Thursday, May 7, 2015

The Rubio-Lee Tax Plan

Jim Geraghty's daily must-read e-mail "Morning Jolt" discussed the Rubio tax plan a couple of days ago:

Under Rubio’s plan, the top rate drops from 39 percent to 35 percent . . . but it kicks in at $75,000 for individuals, and $150,000 for married couples. There are a decent number of individuals making $75,000 and married couples making $150,000 who will be surprised to learn that they’re in the top tax bracket in the United States. Rubio points out that there are various little steps people can take to reduce their taxable income below that threshold -- put money in a retirement account or health savings account, etc., and Rubio-Lee also includes a $2,500-per-child tax credit, which will do a lot for the parents in that higher category. (The other tax rate under Rubio-Lee? Fifteen percent. Right now, the 15 percent tax rate only applies to single filers making $9,225 to $37,450 and married couples making $18,450 to $74,900.)

If you’re a married couple with a combined taxable income of, say, $140,000, currently playing the 25 percent rate, the Rubio tax plan is terrific! Your rate is dropping to 15 percent! But if you’re a married couple with a combined taxable income of, say, $160,000, currently paying a 28 percent rate . . . Rubio-Lee’s 35 percent rate doesn’t look good at all!

Right... sort of. It's true that the hypothetical $160k earning family would have a higher marginal tax rate (35% vs 28%), but would they have a higher tax bill? Under the existing tax plan they pay $31,851.50. Under the Rubio plan they would pay $26,000, a savings of nearly $6,000. It's possible that such families would be OK with the compromise: a higher marginal rate in exchange for a pretty large overall cut and simpler calculations. The actual crossover point (where tax bills would be identical) occurs at $276,450 for married filing jointly. In this bracket the current tax rate is 33%, so the Rubio plan represents only a 2% hike.

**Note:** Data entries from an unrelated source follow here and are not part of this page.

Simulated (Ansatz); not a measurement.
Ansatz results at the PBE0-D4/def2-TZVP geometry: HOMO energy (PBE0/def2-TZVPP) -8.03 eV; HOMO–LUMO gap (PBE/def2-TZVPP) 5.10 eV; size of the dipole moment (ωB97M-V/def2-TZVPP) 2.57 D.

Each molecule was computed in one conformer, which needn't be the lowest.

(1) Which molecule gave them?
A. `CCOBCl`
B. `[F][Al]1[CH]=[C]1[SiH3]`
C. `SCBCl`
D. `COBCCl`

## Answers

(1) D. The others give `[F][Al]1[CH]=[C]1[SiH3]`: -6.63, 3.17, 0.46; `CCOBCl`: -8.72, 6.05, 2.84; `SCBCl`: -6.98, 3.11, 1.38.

What's also worth looking at is how tax bills change as income rises. This is, after all, the reason why we care about marginal tax rates: the higher your marginal tax rate, the argument goes, the less interested you as a taxpayer will be in increasing your income, since an ever-higher portion of your additional income goes to taxes. So consider Geraghty's hypothetical $140k-earning family. Under current law they will be paying $26,587.50; under Rubio-Lee they would pay $21,000. They are contemplating a change which would result in a $20k increase in income. How much do they get to keep? We already figured out their final tax bills, so this is easy: under current law they'd pay an extra $5,264, and under Rubio-Lee an extra $5,000. So even though their marginal tax rate is higher under Rubio-Lee, they'd still be better off when transitioning into the higher bracket.

If they contemplated another $20k increase, then we finally see the marginal rate taking effect: they'd pay an extra $5,600 under current law, but $7,000 under Rubio-Lee. However, as I noted before, they'd still be paying a lower overall bill under Rubio-Lee. Marginal rates are important, but so are overall bills.

So let's recap: Under Rubio-Lee, the top marginal rate is lowered. Actual tax bills are lowered in most cases (the most extra a married filing jointly filer would pay is $2,701 for earnings of $411,500: $111,324 under current law and $114,025 under Rubio-Lee). The marginal rate is increased as much as 7% for some filers, but for those filers their total tax bill is decreased, and marginal rates are decreased for the meaty part of the earnings bell curve (filers currently in the 25% bracket would be reduced to 15%). Nothing is perfect, but this plan seems to balance a number of factors pretty well.